On Wednesday, February 20, 2013 12:00:07 PM UTC, Felix.Frank wrote:
>
> On 02/20/2013 12:02 PM, spankt...@gmail.com <javascript:> wrote: 
> > 
> > Regardless of how much use it has, it is a spof. Once it's down, whole 
> > cluster malfunctiones. With monolithic CA server down, all clusters are 
> > malfunctioning. 
>
> I disagree. An SSL connection requires two peers and at least one signed 
> certificate. The client needs to trust the issuer's certificate, but it 
> needs not contact a ca server to re-validate that certificate for each 
> connection. 
>
> A downtime of the CA service would merely imply that you cannot sign any 
> new certificates for the time being. 
>

And that's already too much. The whole point of this is to avoid spof's of 
any kind and be able to create redundant, highly available Puppet 
infrastructure. Unfortunately, I cant accept single CA server.
 

>
> >     Have you had any success signing the certificate using openssl, when 
> >     the 
> >     CSR originates with the agent (so, as a start, you do step 2 your 
> way?) 
> >     Once you have that working, all that's left to do is doing the CSR 
> >     generation using openssl, which shouldn't be that hard, either. 
> What's 
> >     hard is not doing it on the agent node. 
> > 
> > 
> > No, so far I've complete failure. I tried to do it the Mozilla way, from 
> > the link included in original post, but it fails and I cant find out 
> why. 
>
> I only just looked at that. Lots of script work I won't dive into. 
>
> I advise to do this bottom up: 
>
> 1. Set up a plain old puppet master the usual way, make it work with an 
> agent 
>
> 2. Once that works, add another agent, but don't "puppet ca sign" its 
> certificate but instead use an openssl invocation. Place the signed 
> certificate in the appropriate location on the master host. The agent 
> should receive it during its next connection. 
>
> 3. Once that works, generate a CSR on yet a new agent using openssl, put 
> the files in the appropriate locations in /var/lib/puppet/ssl and do an 
> agent run. It should send your CSR to the master. Repeat step 2. 
>
> 4. Once that works, you're basically there. Doing step 3 on the master 
> node and transferring the files should not be too different. 
>

And what would be the purpose of that? That still includes using puppet to 
create CA, and I want to avoid that completely. What the ideal workflow 
would like is:

1. Puppetmaster's vm's are being booted. No CA nor cert actions taken.

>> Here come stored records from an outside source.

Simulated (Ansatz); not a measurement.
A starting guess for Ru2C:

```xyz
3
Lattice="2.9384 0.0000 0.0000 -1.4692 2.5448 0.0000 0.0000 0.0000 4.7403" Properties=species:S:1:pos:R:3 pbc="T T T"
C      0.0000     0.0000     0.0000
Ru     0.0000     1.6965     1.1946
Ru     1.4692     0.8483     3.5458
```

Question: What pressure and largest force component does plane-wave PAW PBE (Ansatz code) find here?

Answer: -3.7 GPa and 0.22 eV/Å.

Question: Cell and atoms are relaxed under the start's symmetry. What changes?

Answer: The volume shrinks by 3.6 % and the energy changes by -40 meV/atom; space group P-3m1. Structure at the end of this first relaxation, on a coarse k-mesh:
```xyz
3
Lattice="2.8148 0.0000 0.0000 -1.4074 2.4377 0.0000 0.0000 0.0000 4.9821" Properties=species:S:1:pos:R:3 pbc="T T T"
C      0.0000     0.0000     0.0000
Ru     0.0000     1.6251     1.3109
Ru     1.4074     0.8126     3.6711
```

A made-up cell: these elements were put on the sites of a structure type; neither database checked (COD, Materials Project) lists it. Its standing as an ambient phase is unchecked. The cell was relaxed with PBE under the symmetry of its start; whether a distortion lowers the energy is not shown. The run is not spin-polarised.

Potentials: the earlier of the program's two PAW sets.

2. User goes to web app, click's 'generate CA' - CA gets generated.

3. User provides node names to generate - CA generated in 2. is being used 
to generate and sign these.

4. User downloads all files neccessary to place on his puppet nodes.

5. CA and client certs are being placed on vm's booted in 1.

6. User can now use his nodes without any certificate actions required to 
talk to puppetmasters behind the loadbalancer.